An additional class variable opt_selection named opt_selection
is added to allow switching hyper params selection mode. Currently,
supports "max_score" (default), which is to maximize the score;
also supports "one_std_score", which is to apply one-standard-error
rule to the score.
Args:
estimator (Estimator):
A object of that type is instantiated for each grid point.
This is assumed to implement the scikit-learn estimator
interface. Either estimator needs to provide a ``score``
function, or ``scoring`` must be passed.
param_grid (dict or list[dict]):
Dictionary representing grid of hyper-parameters with their
names as keys and possible values. If given as a list of
multiple dicts, will search on multiple grids in parallel.
opt_selection_method (str, default="max_score"):
The method to select optimal hyper params. Default to
"max_score", which means to maximize the score. Can also choose
"one_std_score", which means to apply one standard error rule
on scores.
scoring (str, callable, list, tuple or dict,
default="neg_root_mean_squared_error"):
Strategy to evaluate the performance of the cross-validated
model on the test set.
If `scoring` represents a single score, one can use:
- a single string (see :ref:`scoring_parameter`);
- a callable (see :ref:`scoring`) that returns a single value.
If `scoring` represents multiple scores, one can use:
- a list or tuple of unique strings;
- a callable returning a dictionary where the keys are the
metric names and the values are the metric scores;
- a dictionary with metric names as keys and callables a
values.
See :ref:`multimetric_grid_search` for an example.

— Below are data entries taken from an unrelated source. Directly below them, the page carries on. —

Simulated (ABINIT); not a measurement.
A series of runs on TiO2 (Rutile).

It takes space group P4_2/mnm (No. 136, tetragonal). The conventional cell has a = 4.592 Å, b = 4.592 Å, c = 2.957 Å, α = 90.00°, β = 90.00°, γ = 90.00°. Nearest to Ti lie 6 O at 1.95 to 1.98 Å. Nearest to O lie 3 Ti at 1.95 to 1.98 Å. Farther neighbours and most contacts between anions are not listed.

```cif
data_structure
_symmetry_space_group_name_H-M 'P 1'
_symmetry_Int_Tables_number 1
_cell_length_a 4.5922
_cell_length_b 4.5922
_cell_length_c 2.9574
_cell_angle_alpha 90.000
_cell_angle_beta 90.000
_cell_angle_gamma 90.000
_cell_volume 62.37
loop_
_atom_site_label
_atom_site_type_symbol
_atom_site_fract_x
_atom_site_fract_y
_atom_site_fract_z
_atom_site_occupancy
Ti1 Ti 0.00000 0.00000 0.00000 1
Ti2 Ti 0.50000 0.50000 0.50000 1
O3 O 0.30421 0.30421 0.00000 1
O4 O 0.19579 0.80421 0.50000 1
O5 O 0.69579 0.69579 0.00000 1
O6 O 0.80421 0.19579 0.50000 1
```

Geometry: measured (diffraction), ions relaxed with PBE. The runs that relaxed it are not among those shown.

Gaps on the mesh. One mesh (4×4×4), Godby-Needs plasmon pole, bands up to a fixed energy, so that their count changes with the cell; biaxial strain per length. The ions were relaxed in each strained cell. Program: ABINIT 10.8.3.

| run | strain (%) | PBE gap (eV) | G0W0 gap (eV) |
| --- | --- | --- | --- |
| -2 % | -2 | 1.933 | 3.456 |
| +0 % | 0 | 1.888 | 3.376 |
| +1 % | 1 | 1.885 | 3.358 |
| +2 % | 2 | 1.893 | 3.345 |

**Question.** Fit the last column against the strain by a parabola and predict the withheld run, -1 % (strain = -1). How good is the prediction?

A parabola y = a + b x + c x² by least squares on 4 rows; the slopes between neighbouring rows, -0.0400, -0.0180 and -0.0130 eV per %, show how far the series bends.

In sparse-lm, using "neg_root_mean_squared_error" is default
in contrast to r2_score used in scikit-learn.
n_jobs (int, default=None):
Number of jobs to run in parallel.
``None`` means 1 unless in a :obj:`joblib.parallel_backend`
context.
``-1`` means using all processors. See
:term:`Glossary <n_jobs>` for more details.
refit (bool, str, or callable, default=True)
Refit an estimator using the best found parameters on the whole
dataset.
For multiple metric evaluation, this needs to be a `str`
denoting the scorer that would be used to find the best
parameters for refitting the estimator at the end.
Where there are considerations other than maximum score in
choosing a best estimator, ``refit`` can be set to a function
which returns the selected ``best_index_`` given
``cv_results_``.
In that case, the ``best_estimator_`` and ``best_params_`` will
be set according to the returned ``best_index_`` while the
``best_score_`` attribute will not be available.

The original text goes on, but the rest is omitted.